The Botany Bay Ships

10/13/20242 min read

In the period covered by this project (1787-1800), it is possible to identify all of the ships engaged in the Botany Bay trade:

  • 53 naval transports (merchant ships employed by the Navy Board, and from 1794, the Transport Board) to carry out convicts and stores. Eight of them sailed out twice, making a total of 61 voyages. 18 of these voyages only involved stores and provisions. Two naval vessels were also used, in part, for transportating convicts. Two of these ships never made it to NSW: one struck an iceberg in the Southern Ocean, the other was taken by mutinous soldiers.

  • 8 naval vessels which sailed to NSW in this period in one role or another.

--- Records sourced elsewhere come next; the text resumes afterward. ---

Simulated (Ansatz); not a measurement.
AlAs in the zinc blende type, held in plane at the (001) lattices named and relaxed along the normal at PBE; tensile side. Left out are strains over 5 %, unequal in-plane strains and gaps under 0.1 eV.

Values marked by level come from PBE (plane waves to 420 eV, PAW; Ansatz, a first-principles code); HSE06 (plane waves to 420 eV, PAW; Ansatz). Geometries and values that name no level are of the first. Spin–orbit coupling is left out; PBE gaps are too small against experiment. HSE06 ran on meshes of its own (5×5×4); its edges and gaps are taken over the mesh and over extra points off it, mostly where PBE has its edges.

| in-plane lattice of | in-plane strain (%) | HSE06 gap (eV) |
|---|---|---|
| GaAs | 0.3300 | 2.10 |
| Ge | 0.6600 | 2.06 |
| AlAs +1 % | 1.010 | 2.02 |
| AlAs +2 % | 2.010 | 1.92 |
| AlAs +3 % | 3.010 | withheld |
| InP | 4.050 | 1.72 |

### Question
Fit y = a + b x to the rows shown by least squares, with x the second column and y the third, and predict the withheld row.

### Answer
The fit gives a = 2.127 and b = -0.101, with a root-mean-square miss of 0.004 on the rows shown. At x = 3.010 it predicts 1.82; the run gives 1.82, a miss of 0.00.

  • 39 merchant ships which visited the colony in this period, some to trade, some for repairs, or to wood and water. Eight of these came from England, 13 from British India (one of them twice), and 18 from North America.

  • Four ships belonging to foreign nations, two French and two Spanish, on scientific expeditions.

  • 11 voyages commissioned in the colony, using eight different ships

The Borrowdale, 1784-86, which carried stores to NSW as part of the First Fleet (detail of Francis Holman, ‘First Fleet Storeship Borrowdale’, Australian National Maritime Museum, Object No.00009033)

The 'Marquis Cornwallis' which carried convicts to NSW in 1795 and stores and livestock in 1797 (Francois Balthazar Solvyns, ‘Portrait of Il Netunno, later Marquis Cornwallis, under sail’, 1793, State Library of NSW, ML 1353)

All carried guns, but they were more heavily armed following the outbreak of war with France in 1793. Of the 27 convict transports and storeships employed by the Navy Board during the war, 13 carried 'letters of marque' from government, authorising them to capture enemy vessels if the opportunity arose, and two more were issued with letters of marque while they were as sea.

There was nothing special about their design, although they had to be fitted with a prison and security added to the hatches. In some cases, a barricade was installed on the upper deck. These ships were drawn from a variety of backgrounds – the East and West Indies, the Baltic and the Continent, the coastal coal trade, the whale trade and the slave trade.

Related Readings:

The basic details of the Botany Baymen and their voyages are set out in this table.

The naval transports (for both convicts and stores) can be categorized in a variety of ways - only some of these details can be described here. Most were three-masted with two decks, but several were snows or brigs with only two masts and 14 of them had three decks. Paintings of six and small sketches of another four identified vessels are currently known. For some, we lack sufficiently detailed descriptions to be sure of their configuration. Around half had a poop deck, and a third had a raised quarter deck. We do not have enough information to know how many had a raised forecastle deck.